From Bugzilla Helper: User-Agent: Mozilla/5.0 (Windows; U; WinNT4.0; en-US; rv:0.9.1) Gecko/20010607 Description of problem: I think this is actually a deadlock of some sort in the kernel, but the actual effect is that 'ps aux' hangs up and can't be kill -9'ed. 'strace ps aux' runs through a load of the processes and then gives: stat64("/proc/30945", {st_mode=S_IFDIR|0555, st_size=0, ...}) = 0 open("/proc/30945/stat", O_RDONLY) = 7 read(7, (Interestingly, I could Ctrl-C out of this. I can't tell if the 'ps' process died, or just the 'strace', though, because 'ps' doesn't work. ;-) 'xosview' shows that one CPU spends almost 100% of its time doing 'system' work. (Our machine has 4 CPUs.) I don't know what triggers this; it's happened twice now, the first time after 2 weeks of uptime, this time after only about 3 days. I don't know if this occurs on uniprocessor machines or non-x86 machines. We have a quad-PIII-Xeon machine and that's what we're seeing it on. How reproducible: Sometimes Steps to Reproduce: When it happens, running 'ps aux' will hang. I haven't found a way to make it happen yet. Additional info:
Which kernel version is this ? 2.4.2-2 or the recently released 2.4.3-12 update kernel ?
bob:~: $ uname -a Linux bob 2.4.2-2smp #1 SMP Sun Apr 8 20:21:34 EDT 2001 i686 unknown bob:~: $ /sbin/lsmod Module Size Used by nfs 82816 1 (autoclean) nfsd 70976 8 (autoclean) lockd 53232 1 (autoclean) [nfs nfsd] sunrpc 66352 1 (autoclean) [nfs nfsd lockd] eepro100 17232 1 (autoclean) ipchains 41632 0 (unused) usbcore 52416 1 aic7xxx 136336 0 megaraid 21712 10 sd_mod 11744 10 scsi_mod 98624 3 [aic7xxx megaraid sd_mod] (usbcore doesn't seem to load successfully, but we don't use USB on the system anyway. The bus in most use is the megaraid.)
I know it's a lame answer, but could you try upgrading to the 2.4.3-12 kernel?
Now I know it exists, we probably will. The main problem with this is that the revision histories I've read so far don't make any mention of the sort of lockups I'm seeing, which leads me to suspect it won't be fixed... I'll report back if we have the problems again.
'uname' now gives: Linux bob 2.4.3-12smp #1 SMP Fri Jun 8 14:38:50 EDT 2001 i686 unknown ...and it's happened again. Taken a while for it to occur, admittedly, but it always was a bit random.

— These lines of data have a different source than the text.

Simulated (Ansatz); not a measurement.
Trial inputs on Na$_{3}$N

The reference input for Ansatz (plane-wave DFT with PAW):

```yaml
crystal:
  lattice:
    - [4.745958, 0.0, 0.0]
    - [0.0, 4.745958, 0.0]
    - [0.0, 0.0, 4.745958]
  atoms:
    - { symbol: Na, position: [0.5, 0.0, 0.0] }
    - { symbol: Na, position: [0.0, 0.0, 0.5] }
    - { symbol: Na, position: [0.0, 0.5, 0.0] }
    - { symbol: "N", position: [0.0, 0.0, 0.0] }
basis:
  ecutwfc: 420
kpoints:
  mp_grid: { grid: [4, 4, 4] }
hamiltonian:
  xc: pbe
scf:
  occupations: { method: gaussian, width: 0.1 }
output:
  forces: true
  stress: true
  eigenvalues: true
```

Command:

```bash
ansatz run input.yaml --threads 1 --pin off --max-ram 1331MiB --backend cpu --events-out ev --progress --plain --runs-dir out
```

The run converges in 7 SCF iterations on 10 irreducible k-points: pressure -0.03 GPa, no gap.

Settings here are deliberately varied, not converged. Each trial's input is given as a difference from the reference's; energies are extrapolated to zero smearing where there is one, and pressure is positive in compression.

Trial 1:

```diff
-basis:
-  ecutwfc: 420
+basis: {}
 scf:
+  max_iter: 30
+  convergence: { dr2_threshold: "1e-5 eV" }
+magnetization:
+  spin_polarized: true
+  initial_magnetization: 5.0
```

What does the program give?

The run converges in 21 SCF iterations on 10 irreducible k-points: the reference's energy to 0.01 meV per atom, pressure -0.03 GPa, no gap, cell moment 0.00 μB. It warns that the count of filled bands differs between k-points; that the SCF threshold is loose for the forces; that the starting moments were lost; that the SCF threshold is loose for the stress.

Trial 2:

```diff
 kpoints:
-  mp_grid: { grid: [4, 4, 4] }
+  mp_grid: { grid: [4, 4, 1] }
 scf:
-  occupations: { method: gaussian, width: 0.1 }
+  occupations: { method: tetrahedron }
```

It's crashed 3 times this week, which is annoying since it's a machine used for compilation and work by about 25 people. Any more bright ideas?
I've put an experimental 2.4.3-15 up at http://people.redhat.com/arjanv/testkernels which has a reiserfs bugfix and a "top crashes" bugfix in it. You could give that a shot, to see if the top bugfix is actually a fix for your top/ps bug too.
I have experienced the same behavior on a single CPU machine. top and ps will hang and some of the running processes are extremely slow (at least 30x slower than normal). Linux version 2.4.2-2 (root.redhat.com) (gcc version 2.96 20000731 ( Red Hat Linux 7.1 2.96-79)) #1 Sun Apr 8 20:41:30 EDT 2001 Initializing CPU#0 Detected 1002.291 MHz processor. Console: colour VGA+ 80x25 Calibrating delay loop... 1998.84 BogoMIPS Memory: 1028572k/1048512k available (1365k kernel code, 19552k reserved, 92k dat a, 236k init, 131008k highmem)
I've now used the new kernel (2.4.3-15). Unsurprisingly, it's doing just the same thing. We've monitored the /proc filesystem through the last few lockups and we've noticed that it always seems to be the directory of an Oracle communications process (the process that runs when you use the bequeath protocol and communicates with the server processes). This is an eduacted guess made by examining the processes that we can still identify on the running system - obviously, since we can't read the /proc information it's not possible to make a direct identification of the process. This is pretty obviously only a trigger, though - no process should be hanging up on a /proc read. We've also seen the machine recover from this state, exactly once, with the 2.4.3-12 kernel. We don't know why. Is there any easy way of getting debugging out of a stock Redhat kernel? Up until now, we've only tried a unfocussed "upgrade and cross your fingers" approach, and it sounds to me like we need to try to identify the problem more specifically so that we can get to the root cause and be certain that we have a fix for it.
I answered some of my own questions, and I'll attach some information on the last lockup garnered with SysRq and System.map. In this instance, the machine was basically idle and the only processors active were 0 (running swapper, occasionally) and 3 (running the oracle process; 100% system time according to xosview).
Created attachment 27693 [details] SysRq output from the kernel when in a locked state.
I'm seeing this on a RedHat 7.3 system with 2.4.19 (latest RH kernel) Usually this happens after running a java app (using IBM's JDK 1.3.1 for Linux). The process will spawn a couple of threads and take all the available CPU. After I kill the processes, the ps command will hang (as will top). The only way to get around it is to do a hard reboot (shutdown and reboot do not work).
My kernel is actually 2.4.18-18.7.xcustom (2.4.18-7.x kernel source distributed by RH plus NTFS support compiled as a module)
That's likely to be a seperate problem -- open a new bug. Please collect the sysrq output from the kernel, as the backtraces will tell which process is stuck holding the mm semaphore. Also, check dmesg for any kernel messages during the run. The original bug this message is referring to is presumed fixed during the 7.x cycle, as several problems of this nature were corrected.
I opened bug 80960 as requested.